General Daniel Marsh Frost was born in New York state in 1823. He graduated from West Point in 1844 and came to St. Louis two years later to join a regiment of mounted riflemen at Jefferson Barracks. After fighting in the Mexican War he married Elizabeth (Lily) Graham, granddaughter of prominent St. Louis businessman and philanthropist John Mullanphy and daughter of Major Richard Graham.
After resigning his commission Frost went into business in St. Louis. In 1853 he was converted to Catholicism, being baptized by Father Pierre Jean DeSmet, who thereafter referred to Frost as his godson. Frost was elected to the Missouri Senate in 1854 and introduced a bill for the establishment in St. Louis of a state militia facility that eventuated in the establishment of Camp Jackson. Frost was made brigadier general in command of the First Military District of Missouri, which included the City and County of St. Louis.
Frost was in charge at Camp Jackson, located on the present north or Frost campus of Saint Louis University, in May of 1861 when Nathaniel Lyon captured it for the Union. After being paroled from his prisoner of war status, Frost joined the Confederate Army, in which he also held the rank of brigadier general. Worried about his pregnant wife, who had been separated from her children and exiled from St. Louis to seek shelter wherever she could find it, and angry over the discrimination he believed practiced against northern-born soldiers in the Confederate forces, Frost left the Confederate Army and proceeded to Canada. Mrs. Frost had in the meantime been allowed to return to St. Louis, where her husband joined her in 1865 after taking the oath of allegiance to the Union and being pardoned by President Andrew Johnson.
Lily Frost died in 1872, and two years later Frost married a widow, Harriet Chenie LaMotte. This marriage produced two daughters, Edith Frost McLaughlin and Harriet Frost Fordyce. Second wife Harriet died in 1878, and another widow, Catherine Clemens Cates, became General Frost's third wife. There were no children of this union.
Of the children of Lily Graham Frost and Daniel Marsh Frost, several are well represented by correspondence in this collection. Mary Frost Hirschberg and (James) Reginald Graham Frost married in the United States, although the latter and his children spent much time in Europe. Jane Frost Molesworth, Louise Frost Vernon, and Evelyn Frost Beresford Hope all wed well-to-do Englishmen. Caroline Frost Blacker also married a European. Elizabeth Graham Frost, like her mother known as Lily, never married but also lived abroad.

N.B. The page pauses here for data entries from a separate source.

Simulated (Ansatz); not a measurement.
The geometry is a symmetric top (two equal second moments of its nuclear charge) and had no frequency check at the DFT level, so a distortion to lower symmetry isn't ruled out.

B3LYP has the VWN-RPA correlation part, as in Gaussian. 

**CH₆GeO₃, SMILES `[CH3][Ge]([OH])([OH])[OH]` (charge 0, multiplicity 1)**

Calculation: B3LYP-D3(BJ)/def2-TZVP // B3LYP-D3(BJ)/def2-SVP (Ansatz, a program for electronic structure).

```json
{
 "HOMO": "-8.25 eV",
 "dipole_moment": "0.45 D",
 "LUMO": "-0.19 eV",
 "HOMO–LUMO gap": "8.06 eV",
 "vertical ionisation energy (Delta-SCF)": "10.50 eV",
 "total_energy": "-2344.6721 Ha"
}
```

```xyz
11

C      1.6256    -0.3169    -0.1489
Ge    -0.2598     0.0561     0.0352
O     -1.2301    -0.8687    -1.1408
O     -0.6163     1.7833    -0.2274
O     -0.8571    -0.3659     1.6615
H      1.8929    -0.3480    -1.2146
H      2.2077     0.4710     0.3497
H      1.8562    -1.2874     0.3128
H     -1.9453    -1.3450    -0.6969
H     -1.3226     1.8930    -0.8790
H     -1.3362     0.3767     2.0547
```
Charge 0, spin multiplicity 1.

Edith and Harriet Frost, daughters of General Frost and his second wife Harriet Chenie LaMotte Frost, both married Americans. Edith moved to Chicago after her wedding to George McLaughlin. Harriet, born in 1876, wed Samuel Wesley Fordyce of St. Louis in 1900. Fordyce was a son of Samuel W. Fordyce of the St. Louis and Arkansas Railroad. He studied law at Washington University and was later head of the law firm of Fordyce, White, Mayne, Williams, and Hartman. By 1912 he had become president of Pierce, Fordyce Oil, and during World War I he served as general counsel of the War Finance Corporation in Washington, D.C. The Fordyces continued to reside in St. Louis at Hazelwood, the family home of General Frost's first wife that had descended to Harriet's half-brother John (Jack) Frost. General Frost bought the property from his son and bequeathed it to his daughter Harriet on his death in 1900. This was the Hazelwood estate that Harriet Frost Fordyce gave to the Jesuits in 1952.
During World War I Harriet Fordyce worked with the American Red Cross in France as an ambulance driver and nurse's aide. Upon her return to her beloved Hazelwood she threw herself into the care of her 40 acres and more of landscaped gardens. She and her husband had no children.
The Fordyces enjoyed close connections with many of the Jesuits at Saint Louis University, and Samuel Fordyce converted to Catholicism before his death. In 1959 Harriet Fordyce contributed $1, 050,000 to help the University acquire 22.5 acres in the Mill Creek Valley for campus expansion. The University agreed to rename the north campus Frost Campus in honor of Fordyce's father, General Frost, who had commanded Camp Jackson at the site, and to build a memorial to the general. In consequence, the statue of Nathaniel Lyon, General Frost's adversary at Camp Jackson, that already existed at the intersection of Grand Boulevard and West Pine Street was moved to what is now Lyon Park at the foot of Arsenal Street near the Anheuser-Busch brewery complex.
Harriet Fordyce also funded a chapel for St. John's College in Belize (British Honduras) and a chair of psychiatry at Saint Louis University. She received the Fleur-de-Lis, the University's highest service award, and was named a Foundress of the Society of Jesus, the highest honor bestowed by the order.
Harriet Frost Fordyce died in 1960, having agreed that Hazelwood, whose peace and solitude was being ruined by its proximity to Lambert International Airport, should be sold and the proceeds used to purchase a new retreat site for the Jesuits. The present Fordyce House is located off Telegraph Road in south St. Louis County with a view from the 150 -foot high bluffs of the Mississippi River. It is now used for training, continuing education programs, and as a point of contact for the University with the business and civic communities.